Head of Czech development aid organization notices situation in Romani ghettos all but unchanged
"Always, naturally, somebody can be found who doesn't care for this part of our work. Even in that aspect, however, the situation is changing. Previously the absolute majority of people had a simplified reaction: 'Why, for God's sake, are you aiding the gypsies? It would be better to go to Africa to aid the black people.' Today most people comprehend that this is a problem that must be solved," said Šimon Pánek, a former student leader of Czechoslovakia's Velvet Revolution who is director of the People in Need development organization, in an interview for news server Deník.cz marking the NGO's 25th anniversary.
Pánek's comments on the results achieved by the organization's anti-poverty work in Romani ghettos in the Czech Republic were sober. "Unfortunately, in that area we are not very successful for the time being, in the sense of finding an across-the-board, easy solution. That's not even possible. We do have many offers and programs, mainly for mothers with children and for youth, but the situation is changing very slowly. It is not easy for somebody to move away from the ghetto. It takes a long time, it requires the cooperation of many people. Fortunately, however, at least something has changed - the approach of local municipalities," he said.
The director said he sees a change in the approach taken by local politicians, who in his view have comprehended that this problem cannot be easily "deleted" or moved elsewhere, but must be resolved by the local municipality itself. "The problems on the outskirts of a town cannot be solved by the Government. The state can just set up legislation, or money flows. Locally, the previous 'ostrich' position has been reversed," Pánek said.

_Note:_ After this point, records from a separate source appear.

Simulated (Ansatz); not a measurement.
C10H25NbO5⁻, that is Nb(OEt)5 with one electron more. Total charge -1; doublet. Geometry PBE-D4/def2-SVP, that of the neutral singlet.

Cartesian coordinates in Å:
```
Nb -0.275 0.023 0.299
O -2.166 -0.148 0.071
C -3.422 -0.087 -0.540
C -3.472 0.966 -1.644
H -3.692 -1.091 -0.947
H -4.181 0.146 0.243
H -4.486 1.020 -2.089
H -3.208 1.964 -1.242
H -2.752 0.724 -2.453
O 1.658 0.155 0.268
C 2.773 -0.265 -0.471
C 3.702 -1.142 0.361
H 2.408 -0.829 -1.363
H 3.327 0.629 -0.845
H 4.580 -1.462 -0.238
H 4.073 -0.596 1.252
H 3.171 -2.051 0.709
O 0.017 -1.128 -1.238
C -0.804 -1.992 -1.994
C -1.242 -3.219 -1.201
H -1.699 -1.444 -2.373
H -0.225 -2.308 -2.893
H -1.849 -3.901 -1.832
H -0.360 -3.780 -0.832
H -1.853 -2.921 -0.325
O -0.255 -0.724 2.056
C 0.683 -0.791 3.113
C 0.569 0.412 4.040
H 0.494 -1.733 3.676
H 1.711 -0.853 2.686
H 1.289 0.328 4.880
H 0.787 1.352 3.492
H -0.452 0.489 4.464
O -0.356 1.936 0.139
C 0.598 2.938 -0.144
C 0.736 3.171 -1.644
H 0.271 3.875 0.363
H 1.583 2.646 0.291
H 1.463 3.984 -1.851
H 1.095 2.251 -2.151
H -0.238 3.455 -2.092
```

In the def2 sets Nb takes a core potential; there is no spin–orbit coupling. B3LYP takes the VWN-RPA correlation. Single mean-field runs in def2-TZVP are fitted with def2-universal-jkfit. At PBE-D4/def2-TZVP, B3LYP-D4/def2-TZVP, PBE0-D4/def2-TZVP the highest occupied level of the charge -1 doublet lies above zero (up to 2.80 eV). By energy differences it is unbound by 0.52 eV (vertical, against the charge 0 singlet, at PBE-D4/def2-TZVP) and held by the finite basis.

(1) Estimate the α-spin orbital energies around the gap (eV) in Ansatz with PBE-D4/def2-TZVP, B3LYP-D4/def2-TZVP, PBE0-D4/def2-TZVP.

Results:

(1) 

Such problems, according to the development aid head, are also no longer being addressed just through repressive measures, but collaborations have begun to function between town halls and local police, schools and NGOs. The programs his organization provides focus on children eventually accessing secondary education.
"We are doing our best to demonstrate to parents that they should not be afraid of that, because it makes sense. If they send their children to school, then they will know how to do things and they will not remain unemployable. If that succeeds, and if they are able to overcome the other barriers based on racism that await them in life, then there is great hope that they will leave the ghetto," he said.